Most simply explained, a constructive trust is an equitable remedy imposed to prevent unjust enrichment (see Simonds v Simonds, 45 NY2d 233, 242 ; Sharp v Kosmalski, 40 NY2d 119 ). According to the Court of Appeals, the constructive trust is “the formula through which the conscience of equity finds expression. Where property has been acquired in such circumstances that the holder of legal title may not in good conscience retain the beneficial interest, equity converts him into a trustee” (Beatty v Guggenheim Exploration Co., 225 NY 380, 386 ).
It is an amorphous doctrine, as the constructive trust is “not limited by rigid definition and its very purpose requires flexibility in its application” (In re Alpert, 9 Misc 3d 1102[A], *10). It therefore follows that the constructive trust “has been famously described as a remedy applicable to ‘whatever knavery human ingenuity can invent’” (In re Alpert, 9 Misc 3d at *7 [Sur Ct, New York County 2005], quoting Bogert, Trusts and Trustees Sec. 471 at 29 [2d ed rev]). In fact, it is of such broad scope that attempted precise definitions have been deemed inadequate (see Simonds v Simonds, 45 NY2d 233, 241 ).
Even applicable in the case of an innocent donee, no wrongful act is necessary to find unjust enrichment warranting the imposition of a constructive trust. However, in the case of a bona fide purchaser, he or she takes property free of a constructive trust that would otherwise be imposed (5 Scott, Trusts [3d ed] sec.468).
A constructive trust “is perhaps more different from an express trust than it is similar”, in that “the constructive trustee is not compelled to convey the property because he is a constructive trustee; it is because he can be compelled to convey that he is a constructive trustee” (Simonds v Simonds, 45 NY2d 233, 241 , relying on 5 Scott, Trusts [3d ed], sec. 461-462]). Generally, the following elements must be established to state a claim for this type of relief: (1) a confidential or fiduciary relation; (2) a promise; (3) a transfer in reliance thereon; and (4) unjust enrichment (see Sharp v Kosmalski, 40 NY2d 119, 121 ). Nonetheless, unlike most causes of action, courts do not require strict satisfaction of each element, but rather use them more as flexible considerations (Lester v Zimmer, 147 AD2d 340, 341 [3d Dept 1989]).
Courts most often impose constructive trusts where traditional remedies prove inadequate or unavailable. Perhaps most illustrative in the context of trusts and estates is the landmark case of Latham v Father Divine, 299 NY 22 (1949), where the facts seemed appropriate for a claim for tortious interference with wills, a cause of action that is not recognized by New York law (see Restatement (Second) of Torts §774B [1979-2010], citing Vogt v Witmeyer, 87 NY2d 998, 999 ).

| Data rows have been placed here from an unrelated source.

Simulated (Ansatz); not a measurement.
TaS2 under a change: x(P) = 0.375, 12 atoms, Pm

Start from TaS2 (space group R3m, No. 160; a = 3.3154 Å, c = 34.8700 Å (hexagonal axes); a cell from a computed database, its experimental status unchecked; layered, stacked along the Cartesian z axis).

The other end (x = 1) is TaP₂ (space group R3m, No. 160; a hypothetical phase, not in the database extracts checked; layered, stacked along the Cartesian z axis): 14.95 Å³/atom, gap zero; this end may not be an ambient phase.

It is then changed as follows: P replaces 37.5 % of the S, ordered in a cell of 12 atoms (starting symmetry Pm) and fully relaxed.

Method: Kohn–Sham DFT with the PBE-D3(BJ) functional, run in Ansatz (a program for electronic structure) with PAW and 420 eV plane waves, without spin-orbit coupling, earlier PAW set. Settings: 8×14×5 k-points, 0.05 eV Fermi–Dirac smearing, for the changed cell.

In Latham, the decedent had executed a will, but later expressed a desire to create a new testamentary instrument to contain bequests to other individuals. However, due to fraud, undue influence, and ultimately murder committed by the defendant, the decedent was prevented from executing her new will.
As is often the case where a constructive trust proves to be the appropriate remedy, the Court of Appeals recognized that there was no precedent precisely on point to address the facts presented. But the Court relied upon other well-respected authorities and explained that “[w]here a devisee or legatee under a will already executed prevents the testator by fraud, duress or undue influence from revoking the will and executing a new will in favor of another or from making a codicil, so that the testator dies leaving the original will in force, the devisee or legatee holds the property thus acquired upon a constructive trust for the intended devisee or legatee” (Latham v Father Divine, 299 NY 22 , 26 ).
In light of that rule, along with other analogous Court of Appeals decisions, the Court held that the imposition of a constructive trust was appropriate, as “its applicability is limited only by the inventiveness of men who find new ways to enrich themselves unjustly by grasping what should not belong to them” (299 NY at 27). The Court further stated that “a constructive trust will be erected whenever necessary to satisfy the demands of justice” (see id.).
In coming to its conclusion, the Court cited Matter of O’Hara’s Will, 95 NY 403 (1884), noting that the plaintiffs in that case successfully obtained a constructive trust in their favor, notwithstanding the fact that “disappointed hopes and unrealized expectations were all that the secretly intended beneficiaries, not named in the will, had,” as well as Williams v Fitch, 18 NY 546 (1859), in which the fraud “consisted of the legatee’s failure or refusal to carry out the testator’s designs, after tacitly or expressly promising so to do” (see Latham, 299 NY at 27). Notably, in Latham, there was no discussion of a fiduciary or confidential relationship, one of the elements generally considered in determining the appropriateness of imposing a constructive trust.
In sum, the constructive trust is a remedy that may be applied in a variety of situations where equity demands, despite the feasibility of strictly satisfying its elements, and should be kept in mind as a potential claim to correct a wrong that may not fit squarely within any other cause of action.